Legacy Roads Funding — Year Two
The Legacy Roads and Trails Remediation Initiative received its second year of funding in the US House of Representative’s Fiscal Year 2009 Interior and Environment Appropriations bill but additional hurdles remain that could delay passage until this session of Congress expires.
Last year the Legacy Roads bill poured more than $39 million into badly needed road restoration and removal work. This year's bill contains $70 million for the program, but partisan wrangling and election year dynamics threaten to stall passage of the bill.
Representative Norm Dicks (D-WA), chair of the Interior and Environment Appropriations subcommittee, gets the bulk of the credit for making sure that the Legacy Roads funding continued at an increased level in this year's bill. His leadership was cruicial in protecting our national forest watersheds by funding these long overdue repairs of forest roads and culverts.
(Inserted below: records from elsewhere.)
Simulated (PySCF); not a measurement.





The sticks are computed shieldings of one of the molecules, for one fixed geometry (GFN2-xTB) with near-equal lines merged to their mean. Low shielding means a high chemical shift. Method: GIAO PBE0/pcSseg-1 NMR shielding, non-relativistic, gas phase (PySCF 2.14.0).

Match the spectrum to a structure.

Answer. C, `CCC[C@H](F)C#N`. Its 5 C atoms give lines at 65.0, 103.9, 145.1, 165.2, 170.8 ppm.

WCPR testified on behalf of the Washington Watershed Restoration Initiative in March to request continued funding for the program. We are grateful that the committee heard our request and recommended funding the program at $70 million for fiscal year 2009.
The situation in our forest is critical. Due to chronic lack of funding for maintenance old roads and trails in our forest have been neglected resulting in habitat degradation from road and culvert failures. Roads are the primary source ecosystem degradation in our forests. Roads alter the hydrology of a forest watershed by increasing the flow of surface water and depositing sediments and other pollutants in our streams. Road and culvert failures create physical barriers for fish migration and destroy habitat crucial for a healthy salmon population.
Further, in recent years the Pacific Northwest has been hard hit by powerful storms compounding the damage due to deferred maintenance. Climate experts predict that global warming will produce more and more frequent storms, flooding coastal and low-lying inland areas. Long-term road and culvert maintenance problems estimated at $10 billion nationally must be tackled to avert compound damage to watershed viability from these increasingly powerful storms.
The vast system of roads within the Forest Service, developed primarily for timber extraction, is no longer needed yet these roads go unmaintained and threaten the living systems within our forests. The Forest Sevice has estimated that only one-thirds of the existing roads are necessary to access developed sites. Decommissioning of unneeded roads is a critical part of the solution along with storm-proofing watersheds. Legacy Roads and Trail Remediation Initiative funding is an investment in healthy forest ecosystems by decommissioning and maintaining problem roads and repair fish culverts. Funding will also has the potential to create high-skilled, family-wage jobs in rural communities.
We look forward to the final version of the FY09 Interior Appropriations bill providing $70 million in funding for the restoration of our national forest watersheds through the Legacy Roads and Trail Remediation Initiative.
Wildlands CPR is a member of the Washington Watershed Restoration Initiative.